Hello everyone,
I thought I'd share some information about some experiments and observations I have made recently. If any Keil staff is reading this: Here's a great opportunity to improve your product (i.e. make it generate smaller and faster code).
I am working with an AT91SAM7S, which features early termination of multiplication instructions, i.e. multiplications take between 2 and 5 CPU cycles depending on number of significant bits of the second multiplicand (Rs in the ARM architecture manual, which already mentions the possibility of this feature and states that early termination must be implemented using Rs and not using Rm).
The test program is fairly simple: It multiplies a signed integer variable (32 bit) with a constant with few significant bits (170, which fits in 8 bits, or 45839 (0xB345), which fits in 16 bits.

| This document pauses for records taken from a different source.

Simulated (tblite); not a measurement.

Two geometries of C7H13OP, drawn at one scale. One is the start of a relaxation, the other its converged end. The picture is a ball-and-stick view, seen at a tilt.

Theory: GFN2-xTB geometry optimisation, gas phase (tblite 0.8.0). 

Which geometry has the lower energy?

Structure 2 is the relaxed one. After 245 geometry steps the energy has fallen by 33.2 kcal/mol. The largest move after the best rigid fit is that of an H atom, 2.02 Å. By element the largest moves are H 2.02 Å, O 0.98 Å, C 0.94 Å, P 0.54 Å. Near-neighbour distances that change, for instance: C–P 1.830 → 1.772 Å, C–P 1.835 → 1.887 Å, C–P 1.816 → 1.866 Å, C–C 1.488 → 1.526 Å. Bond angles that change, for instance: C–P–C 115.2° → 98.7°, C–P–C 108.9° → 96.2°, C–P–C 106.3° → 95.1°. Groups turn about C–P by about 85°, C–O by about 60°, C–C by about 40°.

volatile signed int vol_var1 = 0x12345678; volatile signed int vol_var2 = 0x98765432; volatile signed int vol_var3 = 0xDEADBEEF; volatile signed int vol_var4 = 0xDECAFBAD; int main(void) { const signed int multiplicand = 170; vol_var1 = multiplicand * vol_var1; vol_var2 = multiplicand * vol_var2; vol_var3 = multiplicand * vol_var3; vol_var4 = multiplicand * vol_var4; vol_var1 = vol_var1 * multiplicand; vol_var2 = vol_var2 * multiplicand; vol_var3 = vol_var3 * multiplicand; vol_var4 = vol_var4 * multiplicand; for(;;); return(0); }
What I have observed is that if multiplicand is 170, the compiler performs the multiplications with three shift/add operations (taking 3 cycles), even though a regular MUL would only take two cycles (and one register, which could be re-used in each multiplication).
If multiplicand is 0xB345, the compiler loads the value in R1, and then multiplies with "MUL R2, R1, R2", which uses the input variable to determine whether early termination is possible instead of the constant. This means that the multiplication takes between 2 and 5 cycles (biased towards 5 if the value of the variable is random, which is what the compiler should assume), instead of a constant 3 cycles.
I have found no way of influencing the compilers behavior in this case, so the only way to use the chip optimally would be doing the multiplications in assembly.
I'm not a member of Keil's staff, but I'll give it a try anyway...
First of all, I cannot reproduce this. Both RealView Compilers that I use[1] produce MUL instructions.
I see two different aspects of this:
The compiler sees that "multiplicand" is a 16bit type. It doesn't care whether the value would fit in 8bits or not. Multiplying (MUL) a 16bit value would take three cycles worst case to execute on an ARM7TDMI. No difference in execution time compared to three single cycle instructions.
It is arguable just "how constant" a constant actually is. One thing compilers agree about is that a constant cannot be assigned at run-time. Whether the initial value can always be relied upon or not is not defined. Think of a "const uint32_t fwcrc = 0x0L" that will be altered after linking the firmware.
Regards Marcus http://www.doulos.com/arm/
Footnotes: [1] ARM/Thumb C/C++ Compiler with , RVCT3.1 [Build 942] for uVision ARM C/C++ Compiler, RVCT4.0 [Build 471]
> First of all, I cannot reproduce this.
I can reproduce this. It seems that Keil's version of armcc does generate three instructions, when -Otime is specified.
At what optimization setting? I would assume that on low optimization settings, the compiler always uses a MUL to stick as closely to the C code as possible.
You should be able to observe the second behavior, though, where the compiler uses the variable as the second multiplicand and the constant as the first.
The compiler sees that "multiplicand" is a 16bit type.
Actually, since I didn't specify otherwise in the program, it should see it as an int, which is a 32-bit type.
However, looking at the compiler elaborately constructing the multiplication with a "small" constant from shifts and adds, I would assume that the compiler looks closely at the constant to determine the "best" approach for calculating the multiplication, but does not take the early termination feature into account.
It is arguable just "how constant" a constant actually is.
The compiler does not behave differently if the constant is given as a literal, which is pretty much as constant as it can get.
> Actually, since I didn't specify otherwise in the > program, it should see it as an int, which is a 32-bit > type.
Of course. So just looking at the type, the MUL would take five cycles. Which might still end up better than three core cycles plus instruction fetches.
I agree that this is not ideal. In any case, newer RealView compiler versions do generate better code in this case.